For those, like me, who are not enamored of the present Pope's writings, this is a perfect introduction. After a short biographical introduction in which Moynihan spells out the three main thrusts of Cardinal Ratzinger's/Pope Benedict's approach to the crisis in the Catholic Church, the editor produces a compendium of short writings centered around the topics of "His [Benedict's} Faith", "Today's World," and "The Christian Pilgrim." In addition there are three short pieces from the beginning of Pope Benedict's pontificate.

The organization is superb. For me the selection was enlightening, although probably not in the way it was intended to be and seemed to cull from a great many lesser known sources, and the information provided was illuminating. Pope Benedict XVI, in sharp contrast to his predecessor, is a very interior man who has some difficulty sharing the wealth of revelations that came from his insights. Throughout the book I saw more the intellectual than the pastor. Given that the hardcover book was produced at the very beginning of Pope Benedict's pontificate, this can hardly be surprising. However, it gives a lot of credence to those who feared the pontificate because of the singular lack of pastoral charism evinced to that point by Pope Benedict XVI, which should not be read as a criticism of the Pope, merely a personal reaction. And this observation helped me understand my disconnect with him--we are far too similar. In this brief selection of writings, I get the impression of an extremely intelligent, extremely thoughtful, perhaps very holy bull in a china shop. Now, when I said we are similar, I don't mean to claim for myself either intelligence, thoughtfulness, or holiness, but rather that we are both very interior men whose exterior behavior is occasionally, and probably mostly unwittingly akin to that of a bull in a china shop. The recent brouhaha over remarks made during one of BXVI's speeches is a splendid case in point of saying precisely what is on our minds but having it interpreted outside of the context of our minds and the general message. These qualities don't make for the heart of a great pastor. That said, we cannot deny that the Holy Spirit gave us this great leader for this time and for His purposes. And with time, I will probably find myself drawn to understand and love him far better.

The passages in this book point out the crystal clarity of thought. What I was astonished by was the lack of surprises and interesting insights I encountered as I read. Pope Benedict XVI has had a mission to catechize from the basics, and much of what I read here, I read with a sort of acknowledgment of the truth and an implicit question, "And then?" or "What follows from this?" For example:

from Let God's Light Shine Forth
Pope Benedict XVI, ed. Robert Moynihan

A Central Truth
It must be firmly believed as a truth of Catholic faith that the universal salvific will of the One and Triune God is offered and accomplished once and for all in the mystery of the incarnation, death, and resurrection of the Son of God.

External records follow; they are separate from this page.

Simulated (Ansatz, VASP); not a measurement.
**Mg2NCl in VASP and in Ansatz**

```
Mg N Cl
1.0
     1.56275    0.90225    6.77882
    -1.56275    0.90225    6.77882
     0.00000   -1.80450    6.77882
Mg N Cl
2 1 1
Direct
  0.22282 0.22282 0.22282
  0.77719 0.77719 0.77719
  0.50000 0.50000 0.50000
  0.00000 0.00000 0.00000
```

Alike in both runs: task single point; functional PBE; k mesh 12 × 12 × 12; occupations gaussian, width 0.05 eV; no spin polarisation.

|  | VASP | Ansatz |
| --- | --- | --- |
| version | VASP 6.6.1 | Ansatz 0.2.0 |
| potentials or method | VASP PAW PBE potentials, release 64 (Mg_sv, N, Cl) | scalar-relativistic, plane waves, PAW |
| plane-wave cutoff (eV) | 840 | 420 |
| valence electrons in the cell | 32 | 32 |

So, surprise, we must believe that God so loved the world that he gave his only begotten Son that whosoever believeth in Him shall not die but shall have everlasting life--only stated somewhat more ponderously.

This said, I must admit that the excerpts from the Today's World and particularly The Christian Pilgrim sections of the book provide more of what I was looking for. Not that what is articulated above is trivial, it is not, but it's rather like never moving beyond Euclid's postulates. In this case a lifetime of love can be had from meditating upon the truth articulated in the quotation from John, but I find Pope Benedict's articulation of it rather like a very high fiber muffin--nutritious but a bit tough, tasteless, and chewy.

On the other hand:

Proof of the authenticity of my love

In my prayer at communion, I must, on the one hand look totally toward Christ, allowing myself to be transformed by him, even to burn in his enveloping fire. But I must also always keep clearly in mind how he unites me organically with every other communicant--the one next to me, who I may not like very much; but also with those who are far away, in Asia, Africa, America, or in any other place.

Becoming one with them, I must learn to open myself toward them and to involve myself in their situations.

I'm sure the longer works would answer the question raised. But the truth of the matter is that I had enough of reading Benedict in these short passages. I'm neither enlightened nor excited, and frankly, contrary to the previous Pope, I find Benedict's message too gloomy and dire to spark me onwards in faith. Were I to take any part of what I've read too seriously, I'd have to consider going off into the desert and giving up hope for humanity--even though he constantly says not to, his writings are a compendium of reasons to do so.

These are all subjective impressions--gleanings from short works before the Pontificate, and highly colored by my own impressions. For those not deeply aware of Benedict, his career and his writing, this book provides a superb overview and series of insights into the main lines of this great man's thought. For those better acquainted, this book serves as a sort of "Sermon in a Sentence" compendium of short thoughts--a gathering of insights from the many published works and from many speeches, sermons, and lectures given during his career.

For people desiring a better acquaintance with our present pontiff, this book may serve as an excellent resource. I know that it helped me better understand my reticence and lack of rapport. Recognizing my fault in looking at the Holy Father, I can now take steps to remedy it. Going back to a quotation used earlier,

Becoming one with [him], I must learn to open myself toward [him] and to involve myself in [his] situations.

Any lack is not on the part of Benedict, but rather on the part of my own etiolated, scrawny, hardscrabble soul. I demand that he meet my needs, when instead I should be looking to see how he already does and has as leader of the Church and teacher of the truth.

The book is highly recommended for all people who wish to know some of Benedict's thought better without diving into the major works. It is also an excellent book of reflections and insights for people who know and love Benedict and his works quite well.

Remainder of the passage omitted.